Dr. Craig recounts the beginnings of his profession and debates. Including some of the colorful events in his career so far.

KEVIN HARRIS: Hello, and welcome to Reasonable Faith with Dr. William Lane Craig. I'm Kevin Harris. Today we're beginning a special series on a recent conversation Dr. Craig had with Dr. Michael McClymond of ReThink315 before a live audience. This was at one of their events, and you're going to hear some things from Dr. Craig that you may not have heard before as he talks about his history and his lifetime of work. In fact, I've known Dr. Craig a long time but had not heard some of the integral moments in his life that he reveals in this conversation. We've divided it up into a series of podcasts, so stay close and don't miss them. We also don't want you to miss an opportunity to double the impact of your giving to Reasonable Faith. It's that time of year when our matching grant goes into place. Some generous donors will match whatever you give to the ministry of Reasonable Faith up to $250,000. So any gift you give will be doubled from now to the end of the year. So don't let this impact opportunity pass you by. Thank you for blessing Reasonable Faith with your prayers and financial support. Give online at ReasonableFaith.org. Now, part one of “A Dinner Conversation with Dr. William Lane Craig.”

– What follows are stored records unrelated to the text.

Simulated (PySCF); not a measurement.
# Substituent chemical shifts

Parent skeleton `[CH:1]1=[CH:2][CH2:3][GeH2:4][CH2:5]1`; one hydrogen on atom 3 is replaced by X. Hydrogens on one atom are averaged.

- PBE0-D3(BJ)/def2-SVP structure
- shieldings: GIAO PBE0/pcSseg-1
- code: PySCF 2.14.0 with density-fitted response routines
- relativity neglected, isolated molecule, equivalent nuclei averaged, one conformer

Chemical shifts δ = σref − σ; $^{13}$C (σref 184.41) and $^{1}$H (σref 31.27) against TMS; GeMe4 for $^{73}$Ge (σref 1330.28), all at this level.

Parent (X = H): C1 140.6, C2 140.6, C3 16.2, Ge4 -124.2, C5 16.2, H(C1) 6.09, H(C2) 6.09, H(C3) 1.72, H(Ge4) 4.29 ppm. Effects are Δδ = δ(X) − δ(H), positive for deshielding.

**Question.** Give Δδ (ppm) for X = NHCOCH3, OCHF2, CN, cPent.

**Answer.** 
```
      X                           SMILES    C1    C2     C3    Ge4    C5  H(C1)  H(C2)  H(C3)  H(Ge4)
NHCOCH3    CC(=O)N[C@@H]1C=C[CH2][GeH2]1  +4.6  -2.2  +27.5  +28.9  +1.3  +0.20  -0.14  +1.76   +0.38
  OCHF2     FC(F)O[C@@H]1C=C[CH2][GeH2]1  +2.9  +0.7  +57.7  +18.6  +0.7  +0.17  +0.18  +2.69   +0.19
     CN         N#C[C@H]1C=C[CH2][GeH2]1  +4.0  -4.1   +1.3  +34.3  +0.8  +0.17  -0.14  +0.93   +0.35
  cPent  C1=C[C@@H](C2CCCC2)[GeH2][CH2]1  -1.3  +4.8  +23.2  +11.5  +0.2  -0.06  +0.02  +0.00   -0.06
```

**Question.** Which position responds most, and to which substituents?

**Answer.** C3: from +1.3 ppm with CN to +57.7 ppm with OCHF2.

MODERATOR: Dr. Michael McClymond is Professor of Modern Christianity at St Louis University. Mike's written or edited a dozen volumes that [cover] Christian theology, North American religion, world Christianity, comparative religion and biblical studies. Dr. William Lane Craig is a Visiting Scholar of Philosophy at Talbot School of Theology and professor of philosophy at Houston Christian University. He has authored or edited over 30 books including the Kalam Cosmological Argument; Assessing the New Testament Evidence for the Historicity of the Resurrection of Jesus; Theism, Atheism and Big Bang Cosmology; God, Time and Eternity, as well as over a 100 articles in professional journals of philosophy and theology. We got this from your assistant. In 2016, Dr. Craig was named by The Best Schools as one of 50 most influential living philosophers. Give it up you guys for Dr. Mike McClymond and Dr. William Lane Craig.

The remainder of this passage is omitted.